Program synthesis is a special form of automatic programming that is most often paired with a technique for formal verification. The goal is to construct automatically a program that provably satisfies a given high-level specification. In contrast to other automatic programming techniques, the specifications are usually non-algorithmic statements of an appropriate logical calculus.

The idea originated in the 1960s with the aim of using techniques from artificial intelligence to build an automatic programmer, exploiting deep connections between mathematics and the theory of programming. Lack of early success meant that the mathematical approach soon fell out of favour, and lack of immediate success with other techniques led to a drop in enthusiasm for AI in general (the AI winter of the 1970s). Although some researchers still work on formal approaches, more success has been obtained by combining pure deductive techniques with powerful heuristics, and limiting their application to specific domains.

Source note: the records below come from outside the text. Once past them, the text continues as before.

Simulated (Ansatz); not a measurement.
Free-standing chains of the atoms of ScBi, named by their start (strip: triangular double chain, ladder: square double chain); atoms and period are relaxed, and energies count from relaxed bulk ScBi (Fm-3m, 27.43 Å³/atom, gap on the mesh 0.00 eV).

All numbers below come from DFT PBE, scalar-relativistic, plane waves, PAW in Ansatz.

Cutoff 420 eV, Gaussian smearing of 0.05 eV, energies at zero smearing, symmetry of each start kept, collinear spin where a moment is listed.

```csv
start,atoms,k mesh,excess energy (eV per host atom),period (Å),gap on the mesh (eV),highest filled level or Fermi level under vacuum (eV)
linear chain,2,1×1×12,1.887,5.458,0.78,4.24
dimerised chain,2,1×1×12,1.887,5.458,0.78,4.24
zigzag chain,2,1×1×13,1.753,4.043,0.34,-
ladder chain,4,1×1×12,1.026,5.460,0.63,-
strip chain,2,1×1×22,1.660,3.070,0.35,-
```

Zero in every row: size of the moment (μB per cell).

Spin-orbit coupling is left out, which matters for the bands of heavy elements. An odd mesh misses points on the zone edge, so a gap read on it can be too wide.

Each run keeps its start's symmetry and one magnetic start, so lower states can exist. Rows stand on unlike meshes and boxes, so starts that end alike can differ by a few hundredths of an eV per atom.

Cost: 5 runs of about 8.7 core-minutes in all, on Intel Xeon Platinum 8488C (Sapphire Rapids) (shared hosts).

Some feel that the concept of automated program generation often results in poor "factoring" of information. Known redundancy should be factored out, not introduced, it is said. However, sometimes specific programming languages are limited such that one has to introduce repetition of a concept or pattern in order to keep using the same language. Here is a simplified illustration of factoring:

Poor factoring: x = a + a + a + a + a

Good factoring: x = a × 5

Program generation tends to focus on automating the repetition seen in the first example, when a better approach could be to find a higher-order abstraction, which is multiplication in this case. Other examples include putting parameters into a file or database instead of inside application code.

The framework of Manna and Waldinger starts from a user-given first-order specification formula. For that formula, a proof is constructed, thereby also synthesizing a functional program from unifying substitutions. Proof rules include non-clausal resolution, logical transformations, splitting of conjunctive assertions and of disjunctive goals, and structural induction. Murray has shown these rules to be complete for first-order logic. In 1986, Manna and Waldinger added generalized E-resolution and paramodulation rules to handle also equality; later, these rules turned out to be incomplete (but nevertheless sound).